A wide-ranging interview on the pressing issues facing the Jewish people today.

As is the case with most men of principle, especially lawyers, Alan Dershowitz cannot avoid controversy or criticism.

He's been called America's "most peripatetic civil liberties lawyer," "the best-known criminal lawyer in the world" and "the top lawyer of last resort," having taken up the causes of defendants as diverse as Claus von Bulow, O.J. Simpson and Jonathan Pollard.

In recent years, the most passionate causes of this distinguished defender of individual rights have been on behalf of the Jewish people -- where Mr. Dershowitz is our "most public Jewish defender," "Israel's single most visible advocate" and "the Jewish state's lead attorney in the court of public opinion."

A graduate of Brooklyn College and Yale Law School, Mr. Dershowitz, 69, joined the Harvard Law School faculty at age 25 after clerking for U.S. Supreme Court Justice Arthur Goldberg. He has published widely in op-ed columns and is author of more than two dozen books with an international audience, including "Chutzpah: The Case For Israel," "Blasphemy: How the Religious Right Is Hijacking The Declaration of Independence," "Preemption: A Knife that Cuts Both Ways" and, most recently, "Finding Jefferson - A Lost Letter, A Remarkable Discovery, And The First Amendment In An Age Of Terrorism."

In 1983, the Anti-Defamation League presented him with the William O. Douglas First Amendment Award for his "compassionate eloquent leadership and persistent advocacy in the struggle for civil and human rights."

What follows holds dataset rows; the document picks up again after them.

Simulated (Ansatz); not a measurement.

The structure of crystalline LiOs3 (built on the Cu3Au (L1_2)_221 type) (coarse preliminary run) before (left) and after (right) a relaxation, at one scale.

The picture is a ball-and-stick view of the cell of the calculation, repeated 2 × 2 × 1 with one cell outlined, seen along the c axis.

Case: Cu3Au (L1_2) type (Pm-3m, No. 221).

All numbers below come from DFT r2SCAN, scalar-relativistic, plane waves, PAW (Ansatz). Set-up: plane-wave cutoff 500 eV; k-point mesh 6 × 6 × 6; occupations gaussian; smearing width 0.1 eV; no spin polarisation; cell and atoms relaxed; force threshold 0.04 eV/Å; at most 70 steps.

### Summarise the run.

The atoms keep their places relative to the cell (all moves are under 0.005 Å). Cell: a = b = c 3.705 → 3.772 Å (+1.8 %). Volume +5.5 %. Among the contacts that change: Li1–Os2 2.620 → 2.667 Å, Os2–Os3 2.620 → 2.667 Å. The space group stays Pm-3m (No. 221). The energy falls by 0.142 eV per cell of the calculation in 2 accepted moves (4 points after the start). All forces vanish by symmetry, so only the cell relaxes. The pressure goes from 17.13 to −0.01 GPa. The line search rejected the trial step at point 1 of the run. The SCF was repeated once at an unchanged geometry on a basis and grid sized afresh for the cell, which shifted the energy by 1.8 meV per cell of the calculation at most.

In presenting the award, Nobel laureate Elie Wiesel said, "If there had been a few people like Alan Dershowitz during the 1930s and 1940s, the history of European Jewry might have been different."

In a wide-ranging interview, Mr. Dershowitz talked about the difficulties in confronting Holocaust deniers (like Iranian President Mahmoud Ahmadinejad) and minimizers, anti-Semites, anti-Zionists, hecklers, Jewish values, international views of Israel and the prospects for peace in the Middle East.

Over the past few years, he's had much to say about all of them. Some might call his views biased, predictable or unnecessarily confrontational -- but it is difficult to deny their essential logic and moral clarity.

"I will give $10,000 to the PLO if you can find a historical fact in my book that you can prove to be false."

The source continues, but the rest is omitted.